It is not often that the Economist reports on Christian matters, still less on evangelical Christians. Yet the death, in August 2013, of Chinese house-church leader Lin Xiangao, better known as Pastor Lamb, merited quite a long obituary in its columns.
Perhaps it was the fact that no less than 30,000 Chinese Christians tried to attend his funeral in Guangzhou which drew their attention!
I knew Pastor Lamb well and have visited him in his house-church many times since the early 1980s. A quiet, unassuming man,
often smiling, it was difficult to take on board that he had done slave labour in dangerous coal mines for 23 years because of his faith in Christ.
The son of a Baptist preacher, he had done theological training in Hong Kong and returned to Guangzhou. At the young age of 22, in 1946, he began his gospel ministry.
But, soon after the Communist victory in China in 1949, he came into increasing, if unwilling, conflict with the authorities as they sought to control and even crush the Christian church.
Pastor Lamb was one of a few noble evangelical leaders (Wang Mingdao was the most famous) who dared to defy the government, not because they were not loyal citizens, but because it sought to impose atheistic control on the church through the puppet ‘Three Self Patriotic Movement’, whose then-liberal theology was anathema to Lamb.
On the night of 14 September 1955, Pastor Lamb was arrested and charged as a member of a ‘counter-revolutionary clique’. But the ‘accusation meeting’ orchestrated by the Three Self Patriotic Movement on 27 September was a complete fiasco, as no one in his church was willing to come forward to denounce him, as was the usual communist practice.
Despite this, he disappeared into the notorious Chinese labour-camp system for the next 23 years, apart from a brief spell from January 1957 to May 1958, when he was released.
During that time, he told me, God looked after him. From 1963, he did forced labour in the coal mines in north China. He estimated that, during 15 years, he coupled together some two million coal trucks in the dark tunnels. Many men were killed or seriously injured, but he emerged without a scratch.
‘For 20 years, I could have died many times over. But God protected me and protected my faith. I learnt a lesson from Peter who was proud and denied the Lord three times. So I prayed in fear and trembling and the Lord heard my prayer’. By 1977, he was even recognised as a model worker by the colliery!
On 29 May 1978 Pastor Lamb was finally released and returned to Guangzhou. Alone, he began to witness and teach English (now all the rage) to young people at his original home in Damazhan (Big Horse Lane).
Gradually a house-church was formed, which grew to several hundred members and today attracts some 3000 souls to its Sunday and weekday services. Over the last 20 years, every year, some 300-400 new converts have been baptised in half a dozen annual baptismal services.

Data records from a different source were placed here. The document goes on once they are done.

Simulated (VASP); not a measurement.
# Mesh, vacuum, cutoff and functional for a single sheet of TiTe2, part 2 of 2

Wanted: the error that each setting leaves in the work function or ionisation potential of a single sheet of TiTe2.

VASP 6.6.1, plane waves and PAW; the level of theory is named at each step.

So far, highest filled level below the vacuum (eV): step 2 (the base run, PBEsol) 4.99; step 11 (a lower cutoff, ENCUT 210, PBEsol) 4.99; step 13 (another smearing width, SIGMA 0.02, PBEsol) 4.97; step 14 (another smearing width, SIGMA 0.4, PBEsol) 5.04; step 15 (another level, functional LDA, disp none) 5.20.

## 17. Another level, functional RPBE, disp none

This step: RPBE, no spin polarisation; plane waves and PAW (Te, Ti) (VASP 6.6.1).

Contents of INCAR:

All this did not escape the attention of the authorities. Near midnight on 22 February 1990, police rushed upstairs to the meeting-place, confiscated vast amounts of Christian literature and took Pastor Lamb to the police station where he was interrogated. He was released the following day. An official notice was pinned to the door declaring the meeting illegal, and therefore closed down. However, when I visited, a couple of months later, a few brave Christians had crept in to hear Pastor Lamb ‘share’ sitting down (he was forbidden to stand and preach!).
I shall never forget that prayer meeting, as we knelt on the hard wooden floor and the pastor prayed, ‘Oh Lord! We are like the children of Israel at the Red Sea with nowhere to go. Help us, Lord!’
The Lord did answer. A few months later the rain had washed away the official poster. Hundreds of Christians came back and meetings resumed on an even bigger scale. The authorities have ever since turned a blind eye, no doubt also encouraged by the high profile Pastor Lamb had by now gained overseas, particularly in America.
Billy Graham paid him a visit when he came to China. Nevertheless, he always kept his bag packed in the modest room he lived in, at the back of the meeting place — just in case of arrest.
Pastor Lamb was first and foremost a gospel preacher. People in China were (and still are) hungry for the gospel. I remember one sermon I heard him preach in his clear Cantonese, lasting 1 hour and 40 minutes — long even by Chinese house-church standards.
He had his idiosyncrasies. One group of American Presbyterians I took to meet him were aghast at his premillennial prophetic views and penchant for biblical numerology.
He also upset some by denouncing the much-vaunted ‘Back to Jerusalem’ Chinese mission movement as being largely bogus in its early, extremist manifestations overseas.
But this humble servant of God trained a team of younger, full-time gospel workers. They are well able to carry the work forward. The 30,000 Christians who poured out on the streets of Guangzhou to attend his funeral were well aware that an era had passed with his passing.
The older house-church leaders who stood for Christ at so great a cost from the early 1950s to the late 1970s have now largely gone to glory. Pastor Lamb was one of the youngest of this generation.
His younger successors have been well trained. They are well aware that it is because of the living testimony of men and women like Lin Xiangao that, under God, the Chinese church has now grown to over 70 million believers, to become the largest evangelical community in the world.